UPDATE: BNSF officials said just before noon Saturday that the passenger-train suspension has been extended until at least Monday morning, due to additional incidents triggered by the storm. Freight trains may be back on track later today, but no firm decision on that has been determined.
(Original story below)
Mudslides along the Crescent Beach bluff have prompted rail officials to halt freight and passenger-train service between Vancouver and Bellingham until further notice.
BNSF spokesman Gus Melonas confirmed this afternoon (Friday, Jan. 31) that a “significant” slide near the 24 Avenue curve triggered detection alarms at 12:40 p.m.
Debris slid from a 150-foot slope, covering a stretch 30 feet long and five feet deep, Melonas said just before 3:30 p.m.
“This was a significant slide that actually came over the tracks,” he said.
A rail crane was brought in to remove debris, and “all traffic” along the line was suspended, he added.
While initially, freight-train movement was anticipated to resume early this evening, within minutes of speaking to Peace Arch News about the first slide, Melonas called back to report that another incident had occurred “within the hour,” and that he could no longer predict when train travel would resume.
“As we speak, they’re removing the debris,” Melonas said.
The second slide occurred approximately .5 km south of the first. It was also about 30 feet long and four feet deep.
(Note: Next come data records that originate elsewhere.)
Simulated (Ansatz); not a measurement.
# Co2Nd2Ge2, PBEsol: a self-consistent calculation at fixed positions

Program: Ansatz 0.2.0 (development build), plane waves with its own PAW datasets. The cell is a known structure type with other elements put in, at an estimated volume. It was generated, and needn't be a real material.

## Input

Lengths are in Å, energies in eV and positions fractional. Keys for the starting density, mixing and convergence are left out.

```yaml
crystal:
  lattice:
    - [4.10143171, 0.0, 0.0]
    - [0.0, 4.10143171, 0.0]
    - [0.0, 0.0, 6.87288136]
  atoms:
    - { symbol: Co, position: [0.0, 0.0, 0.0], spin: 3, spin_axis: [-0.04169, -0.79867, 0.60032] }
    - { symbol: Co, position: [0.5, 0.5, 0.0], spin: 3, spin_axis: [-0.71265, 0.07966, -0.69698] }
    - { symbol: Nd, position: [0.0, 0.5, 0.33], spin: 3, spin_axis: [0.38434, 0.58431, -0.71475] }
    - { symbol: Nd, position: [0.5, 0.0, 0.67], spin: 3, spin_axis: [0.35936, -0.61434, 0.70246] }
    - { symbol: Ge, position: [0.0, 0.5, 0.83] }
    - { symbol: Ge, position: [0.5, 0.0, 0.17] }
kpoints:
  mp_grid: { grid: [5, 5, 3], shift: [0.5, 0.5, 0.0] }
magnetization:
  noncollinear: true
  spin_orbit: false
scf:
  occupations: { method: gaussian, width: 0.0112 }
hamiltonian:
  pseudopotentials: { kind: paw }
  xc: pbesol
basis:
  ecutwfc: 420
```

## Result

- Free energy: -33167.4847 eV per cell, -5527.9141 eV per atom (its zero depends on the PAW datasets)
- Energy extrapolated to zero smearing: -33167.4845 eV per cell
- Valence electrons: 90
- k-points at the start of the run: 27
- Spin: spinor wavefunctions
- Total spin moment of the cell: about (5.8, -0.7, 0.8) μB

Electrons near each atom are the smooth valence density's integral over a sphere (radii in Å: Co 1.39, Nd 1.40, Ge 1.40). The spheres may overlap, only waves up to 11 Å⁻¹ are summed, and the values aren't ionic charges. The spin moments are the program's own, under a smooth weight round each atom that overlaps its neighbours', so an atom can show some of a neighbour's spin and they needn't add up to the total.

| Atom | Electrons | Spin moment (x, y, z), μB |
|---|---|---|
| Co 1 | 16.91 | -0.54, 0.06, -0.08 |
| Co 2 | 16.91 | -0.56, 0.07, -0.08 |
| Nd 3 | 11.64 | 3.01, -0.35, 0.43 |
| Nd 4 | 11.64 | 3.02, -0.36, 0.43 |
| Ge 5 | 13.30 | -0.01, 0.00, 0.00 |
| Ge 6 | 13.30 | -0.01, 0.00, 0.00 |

Other “slippages” within the area continue, and monitoring will be maintained 24/7, he said.
Passenger-train service is on a 48-hour hold, with the “ticker” starting at the most recent slide. As long as no further slides occur, it’s anticipated Amtrak will be able to resume service late Sunday afternoon.
“But it depends on conditions,” Melonas said. “If there’s more slides… it’s 48 hours from the last slide.”
Freight-train operation is typically back on track quicker, he said.